Remaining single, we can devote our life full-time to personal evolution. It is no mistake that many priests, shamans and holy people of the past remained single, celibate, and married to something deeper than another human being. Now this can be described in psychological terms as being married to truth. Our human nature weds our higher nature. Our instincts wed our ideals. We are at one, singular of purpose, as we evolve in life.
There is great pressure within conventional society to be in a couple—and then to get married and have children. On the surface, being married with children seems so worthy. Family life creates a stable setting to raise children, to pass on property and wealth in an orderly manner, and also to pass on the traditions and values of the culture to the next generation. Family life gives meaning and identity to so many.
The darker, unacknowledged purpose of being married with children is to create a vehicle for passing on denied trauma. Non-reflective, socially sanctioned family life with all the rigors of childrearing is a convenient way to divert our energy from the healing path. Few who are married with children have but the merest time for introspection. Instead of resolving their psychic carnage from childhood, they unconsciously project it unto their spouses and children. Their spouses and children carry the burden of whatever wounds or unfulfilled wishes remain within. Eventually these buried hurts erupt in conflicts of various sorts between us and our spouses and also our children. Maybe they take a generation or two to claw their way to the surface—but they do erupt. Of course, people who deny their deep inner world never acknowledge the source of these conflicts—their own childhoods. Nor do they indict their parents for the wounds they now pass on. Instead they deny—what was done to them and the fact that they are doing the same.
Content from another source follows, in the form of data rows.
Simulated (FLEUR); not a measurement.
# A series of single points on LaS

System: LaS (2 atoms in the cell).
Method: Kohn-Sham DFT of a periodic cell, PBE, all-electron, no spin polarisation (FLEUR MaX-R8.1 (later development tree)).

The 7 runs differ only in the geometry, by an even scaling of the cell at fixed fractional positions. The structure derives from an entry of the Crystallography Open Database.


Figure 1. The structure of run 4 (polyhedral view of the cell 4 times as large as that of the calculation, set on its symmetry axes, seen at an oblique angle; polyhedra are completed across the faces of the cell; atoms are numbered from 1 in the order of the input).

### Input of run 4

Collectively, a married populace with children seek saviors and enemies of all sorts—externally. Onto these angels and devils the norm projects split-off dreams of fulfillment and rescue—and revenge. We can always formulate heroes and saints to rescue us and give us meaning and villains to hate if we remain unconscious of the harm roiling inside of us. Unconscious tribes and nations, filled with unacknowledged rage and unfulfilled love, are quick to go to battle and call it God’s war and will. Or perhaps they just destroy the psyches of their children. This is the cruel privilege of unconscious parenthood.